Experience with Grapevine: The Growth of a Distributed System
Michael D. Schroeder, et al. - 1984
-------------------------------------------------------------

Summary: This paper presents the author's experience in scaling
Grapevine, an early distributed system that provided message delivery,
naming, authentication, and resource location services to Xerox sites.

System overview: replication in Grapevine

  - Message delivery: Servers accept any mesasge for delivery, thus
    providing replicated submission service.  All users have inboxes
    on at least two servers, thus replicating the delivery path.

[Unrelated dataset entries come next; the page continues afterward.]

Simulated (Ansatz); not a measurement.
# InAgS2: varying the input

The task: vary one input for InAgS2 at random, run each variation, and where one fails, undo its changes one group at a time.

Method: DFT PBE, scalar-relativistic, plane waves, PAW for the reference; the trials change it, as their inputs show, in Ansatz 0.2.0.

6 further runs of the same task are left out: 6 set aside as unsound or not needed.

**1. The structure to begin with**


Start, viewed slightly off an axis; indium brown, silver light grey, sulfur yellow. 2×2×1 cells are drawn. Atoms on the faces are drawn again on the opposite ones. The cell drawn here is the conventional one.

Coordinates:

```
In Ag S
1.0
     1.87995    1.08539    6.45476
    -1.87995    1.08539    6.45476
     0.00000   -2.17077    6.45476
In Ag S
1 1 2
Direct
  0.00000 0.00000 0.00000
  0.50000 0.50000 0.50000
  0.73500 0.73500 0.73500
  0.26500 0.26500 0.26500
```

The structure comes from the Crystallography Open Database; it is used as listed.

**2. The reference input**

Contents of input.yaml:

  - Registration: Hierarchical names [name].[registry] are mapped to
    information about users, machines, access control lists, etc. in
    the registration database.  The database is distributed and
    replicated at the level of a registry.

System scalability: design goals and experiences

  - Ideal scalability: The cost of any computation performed by a
    single server should not grow as a function of the total system
    load or the number of servers in the system.  This way, the power
    of an individual server won't limit the growth of the system.

  - Limited scalability: The design goal was to be able to expand
    system capacity up to 30 servers and 10,000 users by adding more
    servers of fixed power rather than using more powerful servers.

  - The cost of ideal scalability would have been added complexity and
    reduced performance.  For example, in Grapevine, this would
    involve adding another layer to the naming hierarchy and keeping
    only partial configuration information in each server.

System configuration: manual configuration is hard

  - For example, in Grapevine, there are many factors involved in
    choosing a distribution of registry replicas and inboxes and it is
    hard to develop guidelines for making such decisions.

Transparency of distribution and replication: not so transparent

  - As in a lot of distributed systems, the system appears to be one
    large computer except for performance and error handling.

  - Lesson: Users want to know the system's state of availability.  If
    a user cannot access his inbox, he wants to know what the problem
    is so that he has an idea of how long the problem might last.

Reliability:

  - The primary technique for achieving high reliability is
    replication.  Thus, reliability becomes a problem of resource
    management.  Lack of resources can lead to system paralysis.
    Using redundancy requires the system to have spare resources under
    normal operation.  Such extra capacity is also important for
    handling peak loads gracefully.

Questions:

  - Should one design for ideal scalability or the limited scalability
    of Grapevine?  What are the costs of making one decision over the
    other?

  - Certain things in distributed systems simply take time and have
    different failure modes than they would in a single-computer
    system, and people accept that (e.g., registry propogations in
    Grapevine, DNS propogation).  Should we give up on trying to
    achieve transparency when things like performance and error
    detection simply cannot be made transparent (e.g., RPC)?